Our research has shown how entangled companies sustain distinctive competitive advantages in various industries by building unique and enviable cultures that stimulate creative thinking, constantly generate new ideas, motivate high performance and consistently delight customers.

Leaders of high-performing companies view their business as a system that requires the synchronizing of key subsystems. Great leaders know that the future success of any enterprise rests on the strength of their leadership subsystem, which includes the current and future direction of the enterprise and their leadership pipeline — how tomorrow’s leaders are being developed today.

The leadership pipeline is a lot more than merely planning for leadership succession. The pipeline is a set of integrated steps that begins with having the right people on board, extends to daily reinforcement of right behaviors and manifests itself in discretionary thinking and exceptional performance. If you want to do better in 2013 and beyond, assessing your leadership subsystem is a good place to start. The following questions spanning eight key areas can help you begin.

Core values. Does the company have a set of explicit core values? Were staff from all levels of the company involved in creating these values? Are the values easy to understand? Does the set of core values, taken together, convey the spirit of the company? Are the values conspicuously displayed throughout work areas to remind employees about the values the company holds most dear?

Code of conduct. Have employees created a code of conduct that exemplifies how core values appear in daily behaviors? Do employees hold themselves and others mutually accountable for right behaviors? Does the performance evaluation and management system recognize and reward employees for exemplifying core values?

Organizational Purpose. Does the vision for the company’s future inspire suppliers and key partners as well as employees? Does the company mission clearly state daily commitments in serving the stakeholders? When employees meet formally to conduct company business, do they review and reinforce the organizational purpose (values, vision, and mission)?

Leadership Philosophy. Does each employee understand the difference between leadership and management? Is every employee viewed as a leader who has influence upon others? Does each employee have a defined circle of influence through which he or she can affect change?

Trust and Caring. Is each employee trusted to act as a responsible adult? Have the company shed a 20th century command-and-control management approach for a 21st century trust-and-track leadership approach? Does each and every leader work on building relationships based on trusting and caring for others? Does the performance evaluation and management system recognize and reward leaders for relationship building? Are leaders who fail to meet this standard assessed, counseled, and coached to develop these skills? Are leaders who fail to respond to positive development efforts relieved from duties and encouraged to find employment elsewhere?

Learning and Growth. Are employees at all levels taught how to read company financial reports and to assess functional performance related to cost and expense management and revenue generation? Does each employee understand how his or her daily performance contributes to company goals and objectives? Does each employee have an individual development plan that identifies three strengths to be leveraged as well as three improvement areas for the next performance year?

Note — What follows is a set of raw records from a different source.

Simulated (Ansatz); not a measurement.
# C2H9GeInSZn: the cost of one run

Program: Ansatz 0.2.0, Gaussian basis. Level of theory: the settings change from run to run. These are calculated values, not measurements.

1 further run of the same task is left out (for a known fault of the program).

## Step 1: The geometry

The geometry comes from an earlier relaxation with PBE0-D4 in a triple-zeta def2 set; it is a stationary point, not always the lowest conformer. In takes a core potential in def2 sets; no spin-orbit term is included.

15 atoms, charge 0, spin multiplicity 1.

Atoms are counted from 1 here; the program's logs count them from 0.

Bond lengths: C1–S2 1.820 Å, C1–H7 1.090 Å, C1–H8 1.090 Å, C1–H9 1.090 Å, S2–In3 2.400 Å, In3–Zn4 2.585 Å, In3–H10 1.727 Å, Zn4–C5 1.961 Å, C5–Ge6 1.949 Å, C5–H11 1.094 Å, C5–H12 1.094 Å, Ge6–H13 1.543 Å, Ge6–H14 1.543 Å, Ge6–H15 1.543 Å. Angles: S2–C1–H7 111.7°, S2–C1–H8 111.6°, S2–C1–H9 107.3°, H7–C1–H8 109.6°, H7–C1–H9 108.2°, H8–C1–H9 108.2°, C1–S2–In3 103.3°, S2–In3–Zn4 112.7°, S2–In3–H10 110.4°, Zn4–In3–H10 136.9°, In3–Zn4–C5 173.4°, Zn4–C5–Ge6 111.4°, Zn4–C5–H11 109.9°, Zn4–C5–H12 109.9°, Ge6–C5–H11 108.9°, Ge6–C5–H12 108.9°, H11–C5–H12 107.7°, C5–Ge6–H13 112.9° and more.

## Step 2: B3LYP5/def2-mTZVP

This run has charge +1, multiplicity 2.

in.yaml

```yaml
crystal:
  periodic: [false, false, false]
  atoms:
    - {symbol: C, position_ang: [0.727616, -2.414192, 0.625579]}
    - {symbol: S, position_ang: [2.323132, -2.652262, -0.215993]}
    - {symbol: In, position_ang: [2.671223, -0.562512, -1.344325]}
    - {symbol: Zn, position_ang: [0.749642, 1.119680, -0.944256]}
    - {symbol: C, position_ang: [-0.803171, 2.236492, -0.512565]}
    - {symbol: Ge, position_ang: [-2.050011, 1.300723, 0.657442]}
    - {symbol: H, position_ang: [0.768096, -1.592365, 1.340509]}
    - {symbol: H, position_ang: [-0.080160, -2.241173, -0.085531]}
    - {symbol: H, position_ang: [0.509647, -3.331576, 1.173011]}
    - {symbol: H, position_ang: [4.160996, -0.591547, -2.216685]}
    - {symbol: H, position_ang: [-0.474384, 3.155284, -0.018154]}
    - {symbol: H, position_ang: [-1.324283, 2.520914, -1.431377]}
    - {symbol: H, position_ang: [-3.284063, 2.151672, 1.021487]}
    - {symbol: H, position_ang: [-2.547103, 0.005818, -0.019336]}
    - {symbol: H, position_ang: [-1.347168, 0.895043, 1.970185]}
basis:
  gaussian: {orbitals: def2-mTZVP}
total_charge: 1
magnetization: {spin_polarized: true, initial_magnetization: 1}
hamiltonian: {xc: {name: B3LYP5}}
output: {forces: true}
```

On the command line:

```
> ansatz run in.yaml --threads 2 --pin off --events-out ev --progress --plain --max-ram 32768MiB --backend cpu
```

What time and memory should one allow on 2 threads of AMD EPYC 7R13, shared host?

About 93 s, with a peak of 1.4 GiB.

Transparency. Are employees receiving all the necessary daily and weekly information from which to make decisions? Do employees receive routine, comprehensive reports of company operations they can use to improve service to their internal customers? Are employees engaged in decision-making at the lowest levels related to cost and expense management as well as revenue generation, if appropriate?

Accountability. Is each employee held accountable for meeting objectives? Does each employee provide a formal accounting of performance, such as weekly huddles (ala The Great Game of Business (1992) by Jack Stack and Bo Burlingham, New York: Currency-Doubleday)? Responsibility without accountability results in less than optimal performance!

Although answers to some of the above questions may not be easy, they provide a starting point for improving the leadership system within any company. The eight areas above serve as a framework through which leaders can work during the course of a year. Some areas are sequential, such as the code of conduct following establishment of core values, while others can run concurrently, such as learning and growth along with transparency. The keys to success are doing honest assessments, confronting the brutal facts, and pursuing solutions for each response that lacks a definitive “Yes!”.